Fans of Korean beauty often want to know how to make sure that the stuff they’re buying is authentic, as in, actually made by the company that…you know, makes it.
The best way to do that, of course, is to buy from trusted sellers. I have a list of Korea-based shops I like, but sometimes it’s not possible to shop with them and sometimes you happen to get a sheet mask or product and you don’t know its provenance.
So how do you know that your Korean beauty products are authentic?
There’s an app for that.
How I found out about Korean beauty authentication apps
A company called Hiddentag contacted me earlier this month. They wondered if I might be willing to write a paid post about their counterfeit-detection technology on fan-b. I let them know that I don’t publish sponsored posts and moved along.
What they do seemed interesting, but I was reluctant to write about it for a few reasons. One, I didn’t think that many counterfeit goods were circulating in the US, especially not from trusted sellers. Two, I didn’t want ten bloggers to end up writing paid posts about the technology and then deal with readers wondering if I’d taken the money, too, and just failed to disclose it.

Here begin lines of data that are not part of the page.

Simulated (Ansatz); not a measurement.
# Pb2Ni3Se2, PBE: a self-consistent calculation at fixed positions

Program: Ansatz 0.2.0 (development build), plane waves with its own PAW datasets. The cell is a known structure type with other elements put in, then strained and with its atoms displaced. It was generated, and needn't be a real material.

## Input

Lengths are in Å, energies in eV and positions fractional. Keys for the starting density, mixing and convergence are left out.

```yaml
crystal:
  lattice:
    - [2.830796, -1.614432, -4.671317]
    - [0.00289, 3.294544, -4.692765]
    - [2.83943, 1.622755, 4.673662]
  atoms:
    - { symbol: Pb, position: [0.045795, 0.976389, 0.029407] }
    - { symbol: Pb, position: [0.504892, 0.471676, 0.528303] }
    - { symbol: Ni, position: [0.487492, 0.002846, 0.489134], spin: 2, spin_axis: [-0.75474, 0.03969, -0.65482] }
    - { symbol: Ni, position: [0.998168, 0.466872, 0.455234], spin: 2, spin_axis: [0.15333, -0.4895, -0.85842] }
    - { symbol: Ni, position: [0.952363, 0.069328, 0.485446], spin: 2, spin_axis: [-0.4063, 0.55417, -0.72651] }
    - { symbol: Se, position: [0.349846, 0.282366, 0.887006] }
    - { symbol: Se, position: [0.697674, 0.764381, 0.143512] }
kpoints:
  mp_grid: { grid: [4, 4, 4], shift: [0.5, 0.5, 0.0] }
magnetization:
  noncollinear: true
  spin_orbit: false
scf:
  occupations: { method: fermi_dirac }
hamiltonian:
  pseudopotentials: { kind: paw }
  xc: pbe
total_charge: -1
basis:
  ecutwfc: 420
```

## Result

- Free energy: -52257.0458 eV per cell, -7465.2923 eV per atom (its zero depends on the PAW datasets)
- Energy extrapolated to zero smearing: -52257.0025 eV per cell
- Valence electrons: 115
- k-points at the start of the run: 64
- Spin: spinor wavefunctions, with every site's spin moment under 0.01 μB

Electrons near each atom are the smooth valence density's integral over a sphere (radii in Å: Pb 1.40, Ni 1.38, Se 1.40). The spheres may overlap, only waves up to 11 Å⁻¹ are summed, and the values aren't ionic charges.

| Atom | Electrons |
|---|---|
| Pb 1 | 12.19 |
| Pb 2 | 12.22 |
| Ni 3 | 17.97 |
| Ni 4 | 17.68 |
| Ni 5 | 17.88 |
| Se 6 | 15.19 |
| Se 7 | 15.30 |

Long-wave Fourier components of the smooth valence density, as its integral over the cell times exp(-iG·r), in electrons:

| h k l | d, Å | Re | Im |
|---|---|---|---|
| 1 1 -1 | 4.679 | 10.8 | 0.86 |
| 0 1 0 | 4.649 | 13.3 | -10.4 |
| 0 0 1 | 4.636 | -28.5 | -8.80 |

A few days later, I was talking to @doglovesasianbeauty on Instagram and they wondered if they had a counterfeit mask in their collection. I remembered that certain stickers on some Korean beauty products actually contain hidden information that can be read by an app, which can authenticate the products. @doglovesasianbeauty was unable to authenticate their products because the stickers were from an earlier era, but I realized that I could probably make a fairly low-key video for Instagram that would show how to use the apps.
I pulled out my camera, fired up the lights, and began scanning masks from my recent NYC kbeauty haul using my phone. I anticipated that the video would just show a cool tool since I only shop at trusted retailers, but as I filmed, one of my masks was identified as counterfeit. This is the actual moment I realized that something wasn’t right, uncut aside from me removing the Biggie Smalls track that was playing in the background (since YT would block my video on copyright grounds if I kept the song in).
How I prepared to write this post
When talking about counterfeit goods — especially from Asia — a lot of people jump to conclusions without doing the homework and providing #receipts. Here’s what I did before writing this post:
- I wrote back to Hiddentag to ask them a ton of questions about their technology.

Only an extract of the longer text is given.